You can read a thoughtful review of the film here:
http://www.speroforum.com/a/33436/Of-Men-and-Gods-a-meditative-film-on-faith-in-the-face-of-violence

Or get the classic Kermode and Mayo 5Live approach on video here:
http://www.bbc.co.uk/programmes/p00cnj7w

I'd proposed a short festival of films for National Inter Faith Week 2010 at Phoenix Square but left it too late (and had too much to do for that week in other ways) to make it happen then. It's on my agenda for when it returns later this year though. Such festivals are a regular feature at Phoenix Square, where they've recently had programmes of films on such diverse themes as cycling, LGBT issues, and the spoken word. We're also thinking of approaching them to do something similar for the return of Leicester Speaks (AKA Local Democracy Week). I'm looking forward not just to seeing this movie, but also giving it extensive coverage here on the blog.

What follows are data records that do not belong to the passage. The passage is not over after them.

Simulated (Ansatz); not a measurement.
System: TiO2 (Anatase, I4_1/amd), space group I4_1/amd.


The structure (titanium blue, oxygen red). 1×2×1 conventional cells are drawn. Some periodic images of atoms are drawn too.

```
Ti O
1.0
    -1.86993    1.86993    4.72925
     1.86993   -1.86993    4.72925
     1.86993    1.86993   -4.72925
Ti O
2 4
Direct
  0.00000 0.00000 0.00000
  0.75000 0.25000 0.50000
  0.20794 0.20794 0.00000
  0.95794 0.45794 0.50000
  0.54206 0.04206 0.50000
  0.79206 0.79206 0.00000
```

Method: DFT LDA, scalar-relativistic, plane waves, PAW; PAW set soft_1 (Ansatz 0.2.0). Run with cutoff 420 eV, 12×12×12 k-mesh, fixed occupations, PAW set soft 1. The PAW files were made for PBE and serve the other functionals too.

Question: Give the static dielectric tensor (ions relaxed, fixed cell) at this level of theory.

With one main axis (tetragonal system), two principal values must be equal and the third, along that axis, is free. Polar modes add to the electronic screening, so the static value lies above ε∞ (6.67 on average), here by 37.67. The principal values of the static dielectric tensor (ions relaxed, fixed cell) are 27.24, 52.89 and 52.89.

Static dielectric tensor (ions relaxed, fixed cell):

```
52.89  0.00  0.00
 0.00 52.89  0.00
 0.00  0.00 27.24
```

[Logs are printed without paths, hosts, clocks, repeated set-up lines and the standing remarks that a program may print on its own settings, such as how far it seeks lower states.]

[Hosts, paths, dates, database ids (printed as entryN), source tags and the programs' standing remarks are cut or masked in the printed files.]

There's a mounting sense of anticipation and excitement as we walk toward Phoenix Square; the place is probably busier than I've ever seen it. There are certainly more priests here than I've ever seen turn out for a movie before (including Father John Lally, long standing member of Leicester Council of Faiths). We make our way through the small throng to the box office. I am already relishing this communal experience, looking forward to the collective spellbinding dance of colour and form before our eyes in the darkness of Screen 1. Which of us will request entrance to what is bound to be a united spritiaul experience in this forlorn and forsaken day and age of individuated isolated atomism?

"Two for Of Gods and Men please" I ask. "Sorry sir; sold out."